While a brisk economy is generally considered the most important cause of the decline, Clinton’s senior circle of economists reckons that changes in state welfare policies--and in the message directed at recipients--account for roughly a third of the departures.

And that message has begun to trickle down to recipients.

“There is a general perception that the future of welfare is more uncertain, that the rules have changed,” says Dan Bloom of the Manpower Demonstration Research Corp., a firm that has conducted extensive interviews with welfare recipients to gauge the impact of new programs.

Advertisement

When Mississippi caseworkers started telling new applicants they would have to work immediately to continue receiving benefits, one in three never came back. In Wisconsin, half of new applicants walked out and never returned. Across the country, hundreds of thousands of recipients with other sources of income or reasonably good job prospects forsook the welfare system and simply melted from the rolls.

But the rate of decline is expected to slow, and states will soon come face to face with the limitations of message. A stern admonition to get a job--paired with a strong economy--may scare the most employable off the rolls. But it will take much more than that--more effort, more risk, more money--to pry most of the remaining three in four from their dependence on public aid.

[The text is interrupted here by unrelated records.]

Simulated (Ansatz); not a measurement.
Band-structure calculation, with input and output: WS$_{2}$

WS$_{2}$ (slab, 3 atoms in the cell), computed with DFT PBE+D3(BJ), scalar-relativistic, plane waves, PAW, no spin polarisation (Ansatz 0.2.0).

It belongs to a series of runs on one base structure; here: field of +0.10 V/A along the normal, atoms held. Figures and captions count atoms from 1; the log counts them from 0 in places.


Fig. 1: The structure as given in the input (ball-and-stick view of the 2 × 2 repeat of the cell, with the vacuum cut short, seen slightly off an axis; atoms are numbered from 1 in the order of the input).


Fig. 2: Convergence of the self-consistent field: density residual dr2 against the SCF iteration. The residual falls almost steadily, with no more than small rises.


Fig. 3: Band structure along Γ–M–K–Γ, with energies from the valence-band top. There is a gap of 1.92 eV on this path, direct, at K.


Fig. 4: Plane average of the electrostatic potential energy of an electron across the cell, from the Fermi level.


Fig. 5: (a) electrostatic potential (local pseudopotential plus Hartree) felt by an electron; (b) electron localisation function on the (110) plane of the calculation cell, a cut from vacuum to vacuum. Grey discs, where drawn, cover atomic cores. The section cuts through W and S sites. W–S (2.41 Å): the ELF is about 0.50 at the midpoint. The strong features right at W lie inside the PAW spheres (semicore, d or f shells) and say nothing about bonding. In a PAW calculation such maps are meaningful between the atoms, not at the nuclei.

Financial Incentives Offered Employers

Even with the national economy humming along at 4.8% unemployment, states face substantial challenges in getting employers to hire welfare recipients. Most are dealing with employer reluctance the old-fashioned way: by offering financial inducements.

For example, Massachusetts, Oregon and Mississippi, all early entries in the welfare-reform effort, are providing wage subsidies to help employers offset for six to nine months the cost of hiring and training welfare recipients.

Beyond the immediate challenge of putting disadvantaged job-seekers to work is the even greater challenge of keeping them there.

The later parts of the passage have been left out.